Solvent,
I think the price of ALYD already reflects the growth rates you anticipate. Conventional investment theory would say that today's closing price for ALYD is the present value of all future earnings.
It seems that with a Y2k company the problem is simplified as the time frame is finite and the earnings stream is not clouded by a lot of product issues. You can go through the present value analysis, and the result will be just as obvious - with a market cap of $284 million, and eight months to earn those dollars, it seems that ALYD is overpriced.
As with other "one trick ponies" ALYD is hanging its hat on the Y2k problem and come January 1, 2000, the employees will be looking to Mr. Gruder for direction. Mr. Gruder has made a superficial effort to look at the local (Charlotte) software companies for an acquisition, but none of them provide the earnings that would justify a market cap of $284,000,000.
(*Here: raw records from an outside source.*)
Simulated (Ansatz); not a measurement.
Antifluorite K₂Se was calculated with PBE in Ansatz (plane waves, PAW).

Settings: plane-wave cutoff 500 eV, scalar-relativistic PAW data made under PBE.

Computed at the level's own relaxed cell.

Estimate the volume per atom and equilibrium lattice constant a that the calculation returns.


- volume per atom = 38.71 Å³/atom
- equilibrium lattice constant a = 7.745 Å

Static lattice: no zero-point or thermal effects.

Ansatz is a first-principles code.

$284,000,000 divided by eight quarters = $35,500,000/ quarter. What are earnings expected to be next quarter?
In September of 1996 the price of ALYD was $17.00. Today, 18 months later, it is $16.75. This doesn't sound like a buy and hold stock to me. And it could hardly be called a value play. So perhaps it is a trading vehicle? Mr. Gruder did the math and probably decided that he better take the money and run. So far Gruder and Tech are the only ones that have made money on ALYD.